Keywords

1 Introduction

Distances are at the heart of many signal processing tasks [6, 14], and the performance of algorithms solving those tasks heavily depends on the chosen distances. Historically, many ad hoc distances have been proposed and empirically benchmarked on different tasks in order to improve the state-of-the-art performances. However, getting the most appropriate distance for a given task is often an endeavour. Thus principled classes of distancesFootnote 1 have been proposed and studied. Among those generic classes of distances, three main generic classes have emerged:

  • The Bregman divergences [5, 7, 22] defined for a strictly convex and differentiable generator \(F\in \mathcal {B}:\varTheta \rightarrow \mathbb {R}\) (where \(\mathcal {B}\) denotes the class of strictly convex and differentiable functions defined modulo affine terms):

    $$\begin{aligned} B_F(\theta _1:\theta _2) :=F(\theta _1)-F(\theta _2)-(\theta _1-\theta _2)^\top \nabla F(\theta _2), \end{aligned}$$
    (1)

    measure the dissimilarity between parameters \(\theta _1,\theta _2\in \varTheta \), where \(\varTheta \subset \mathbb {R}^d\) is a d-dimensional convex set. Bregman divergences have also been generalized to other types of objects like matrices [26].
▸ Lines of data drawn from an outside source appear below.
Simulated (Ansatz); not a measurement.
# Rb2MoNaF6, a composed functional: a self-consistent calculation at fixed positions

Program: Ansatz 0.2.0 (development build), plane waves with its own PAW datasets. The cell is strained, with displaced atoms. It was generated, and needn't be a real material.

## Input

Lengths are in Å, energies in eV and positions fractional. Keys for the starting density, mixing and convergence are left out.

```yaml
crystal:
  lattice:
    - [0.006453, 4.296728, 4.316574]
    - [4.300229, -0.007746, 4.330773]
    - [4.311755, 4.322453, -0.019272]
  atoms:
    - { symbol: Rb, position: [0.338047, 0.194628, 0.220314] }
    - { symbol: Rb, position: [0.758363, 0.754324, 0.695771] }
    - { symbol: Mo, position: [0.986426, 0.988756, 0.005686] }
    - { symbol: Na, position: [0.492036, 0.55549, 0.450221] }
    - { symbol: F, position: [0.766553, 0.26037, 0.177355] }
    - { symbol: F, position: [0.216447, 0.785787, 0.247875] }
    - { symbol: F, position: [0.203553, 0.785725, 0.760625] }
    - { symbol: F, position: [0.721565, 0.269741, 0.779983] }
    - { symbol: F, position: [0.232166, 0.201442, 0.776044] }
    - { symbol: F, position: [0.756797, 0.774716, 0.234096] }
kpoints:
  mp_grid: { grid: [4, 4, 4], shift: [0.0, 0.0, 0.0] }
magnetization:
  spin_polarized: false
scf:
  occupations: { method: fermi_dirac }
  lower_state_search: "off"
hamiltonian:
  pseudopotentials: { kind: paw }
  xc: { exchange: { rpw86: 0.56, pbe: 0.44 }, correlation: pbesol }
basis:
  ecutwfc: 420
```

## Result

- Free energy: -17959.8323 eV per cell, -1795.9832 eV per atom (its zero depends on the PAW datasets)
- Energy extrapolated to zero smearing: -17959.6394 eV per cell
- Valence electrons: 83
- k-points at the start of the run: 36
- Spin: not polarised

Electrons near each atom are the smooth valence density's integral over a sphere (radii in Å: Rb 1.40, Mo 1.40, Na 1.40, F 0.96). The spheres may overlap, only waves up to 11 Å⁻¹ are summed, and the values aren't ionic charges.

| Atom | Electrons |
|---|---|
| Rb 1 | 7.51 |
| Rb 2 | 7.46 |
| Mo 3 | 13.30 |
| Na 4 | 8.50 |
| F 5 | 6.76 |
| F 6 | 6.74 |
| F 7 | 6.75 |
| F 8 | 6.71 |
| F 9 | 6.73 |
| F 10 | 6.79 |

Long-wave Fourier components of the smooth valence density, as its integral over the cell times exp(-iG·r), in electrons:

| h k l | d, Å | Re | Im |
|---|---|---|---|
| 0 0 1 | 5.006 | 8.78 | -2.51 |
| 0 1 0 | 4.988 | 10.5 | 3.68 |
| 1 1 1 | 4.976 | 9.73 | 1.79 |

  • The Csiszár f-divergences [1, 11, 12] defined for a convex generator \(f\in \mathcal {C}\) satisfying \(f(1)=0\) and strictly convex at 1:

    $$\begin{aligned} I_f[p_1:p_2] :=\int _\mathcal {X}p_1(x) f\left( \frac{p_2(x)}{p_1(x)}\right) \mathrm {d}\mu (x) \ge f(1)=0, \end{aligned}$$
    (2)

    measure the dissimilarity between probability densities \(p_1\) and \(p_2\) that are absolutely continuous with respect to a base measure \(\mu \) (defined on a support \(\mathcal {X}\)).

  • The Burbea-Rao divergences [9] also called Jensen differences or Jensen divergences because they rely on the Jensen’s inequality [16] for a strictly convex function \(F\in \mathcal {J}:\varTheta \rightarrow \mathbb {R}\):

    $$\begin{aligned} J_F(\theta _1,\theta _2) :=\frac{F(\theta _1)+F(\theta _2)}{2} -F \left( \frac{\theta _1+\theta _2}{2}\right) \ge 0, \end{aligned}$$
    (3)

    where \(\theta _1\) and \(\theta _2\) belong to a parameter space \(\varTheta \).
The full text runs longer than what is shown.